Well, my friends, the verdict is in. And it appears that Jerry Sandusky – the longtime Penn State assistant football coach – is going to jail for a long, long time.
Sandusky was found guilty of 45 of 48 counts against him. One of his six adopted children has also said he was abused, but he was not called to testify.
Just as shocking as the graphic details of the attacks for many Americans was the reported cover-up. The scandal has prompted comparisons with attempts by the Roman Catholic church in the US to protect paedophile priests.
The scandal ended the careers of Joe Paterno, the legendary head coach at Penn State, and Graham Spanier, the university president.

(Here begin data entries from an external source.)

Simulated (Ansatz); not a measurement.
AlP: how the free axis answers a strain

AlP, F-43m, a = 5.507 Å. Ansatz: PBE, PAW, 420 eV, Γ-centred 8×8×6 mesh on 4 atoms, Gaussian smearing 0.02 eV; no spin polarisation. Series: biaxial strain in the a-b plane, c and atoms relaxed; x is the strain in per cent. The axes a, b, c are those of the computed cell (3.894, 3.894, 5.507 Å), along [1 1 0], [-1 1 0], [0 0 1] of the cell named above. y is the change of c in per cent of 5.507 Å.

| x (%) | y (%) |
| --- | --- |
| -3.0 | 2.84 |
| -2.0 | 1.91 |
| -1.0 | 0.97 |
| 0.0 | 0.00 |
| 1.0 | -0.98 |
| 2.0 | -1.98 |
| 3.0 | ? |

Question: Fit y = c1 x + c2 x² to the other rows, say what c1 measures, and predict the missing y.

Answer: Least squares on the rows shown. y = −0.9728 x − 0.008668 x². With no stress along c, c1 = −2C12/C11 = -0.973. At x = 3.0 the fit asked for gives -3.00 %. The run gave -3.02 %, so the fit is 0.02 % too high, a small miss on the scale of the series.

Defense lawyers, according to CBS News, say they will appeal the convictions.
The guilty counts included eight of the most serious charges, involuntary deviate sexual intercourse, with each count carrying a maximum of 20 years in prison, nine counts of unlawful contact with minors, also carrying a 20-year maximum for each count, and 10 counts of endangering the welfare of a child," with a seven year maximum term for each count attached.
Sandusky was found guilty on all six counts related to victim number one, now 18, who broke down on the stand as he testified to being repeatedly sodomized by Sandusky beginning at age 13.
Another emotional accuser, victim number four, says he suffered years of sustained abuse, and found solace in five guilty counts.
Lead defense attorney Joe Amendola said, "I believe the jury acted genuinely and in good faith."
He said, in the end, a mountain of Commonwealth evidence was too much to climb.
"We were in an uphill battle, attempting to climb Mt. Everest from the bottom of the mount," he said. "Obviously, we didn't make it."
Moments after the verdicts were read, Sandusky's bond was revoked and he was immediately remanded to jail.
As he was escorted from court, he took one final glance to his right, to his wife of 45 years. Dottie Sandusky and her family hugged and broke down in tears.
Amendola told CBS News an appeal is planned but, barring a reversal of the convictions, the Sandusky will spend the rest of his life in prison.